Thanks again for all the complements and support.
Thursday morning Lee and Ted showed up at my house early. I gave Lee a GoPro camera so he could shoot some video from another perspective as I was planning on making another road trip video and had two video cameras with me. Everyone was ready and packed looking forward to our first several hundred mile drive leg of our planned road trip. We all had Walkie talkies, with me in the lead Ted in his Elan Sprint followed by Lee in his Elise.
Ted radio’s me right away and says my brake lights are hooked up to the reverse lights. Huh? I know I wired them correctly and even had my wife stand behind the car while I stepped on the brakes. Then it hit me that I had pulled the wiring to trace the reverse light circuit and had probably confused the wires I put back together. Well, at least I have brake lights.
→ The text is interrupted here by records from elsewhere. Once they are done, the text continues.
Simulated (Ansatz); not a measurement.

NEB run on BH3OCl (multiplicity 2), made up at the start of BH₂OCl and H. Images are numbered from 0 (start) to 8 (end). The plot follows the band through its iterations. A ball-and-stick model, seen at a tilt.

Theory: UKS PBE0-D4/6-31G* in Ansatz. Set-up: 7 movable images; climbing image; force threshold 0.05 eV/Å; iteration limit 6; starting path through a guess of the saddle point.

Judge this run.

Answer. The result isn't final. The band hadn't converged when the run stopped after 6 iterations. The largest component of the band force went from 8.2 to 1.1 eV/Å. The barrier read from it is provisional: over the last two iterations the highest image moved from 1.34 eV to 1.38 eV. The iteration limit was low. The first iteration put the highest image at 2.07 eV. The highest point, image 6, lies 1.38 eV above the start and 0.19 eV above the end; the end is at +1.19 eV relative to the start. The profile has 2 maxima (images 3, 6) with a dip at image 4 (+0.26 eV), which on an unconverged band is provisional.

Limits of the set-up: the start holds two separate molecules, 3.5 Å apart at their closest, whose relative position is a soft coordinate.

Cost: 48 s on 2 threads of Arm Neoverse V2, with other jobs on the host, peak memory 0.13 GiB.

The first 30 miles set the tone for our drive as we drove through rolling hillls and farm land. And then the Prince of Darkness struck. Going down a slight hill towards a traffic light my car just stops running.
I coast to the traffic light and park on the side of the road. Not a great place to break down as there is lots of traffic and not much room for a car parked on the side. Ted and Lee pull over next to me as I jump,out of the car and open the rear engine deck. Everything looks fine. Try several times to start the engine, no deal. The police show up as I’m in a dangerous area and after a couple of minutes ask us to move the cars. Ted and Lee move their cars to a empty bank parking lot and come back to push the Europa to the same location.
I removed all the luggage from the rear tray and the rear tray. Electric fuel pump is working, pulled the fuel line banjo’s to confirm fuel pumping to the Weber carbs. Pulled the jets out of the Weber’s to confirm they aren’t clogged. Check the floats to insure they aren’t stuck. Try and start the engine. Turns over but won’t start. Pull the plugs, they get spark. Two of the plugs had cracked ceramic so I replaced all the plugs with an extra set I had with me. Still won’t start. I call my friend Larry to see if he has any suggestions and he offers to come to where I am located to see if he can help.
By this time it’s an hour past our next stop to meet up with the rest of our road trip caravan. I had called them earlier to say we would be late and why. They went to a restaurant and had breakfast. I convince Ted and Larry they should leave to join the rest of the group and worst case I’ll get a tow truck to take the Europa back home and switch to my Elan S1. Will meet them at the hotel tonight. They reluctantly agree and take off. Larry shows up shortly afterwards.
I take Larry through the entire story and we check a variety of things and he suggest it’s ignition and not a fuel problem. I agree, but without a meter I can check anything. So I call a tow truck and send Larry home.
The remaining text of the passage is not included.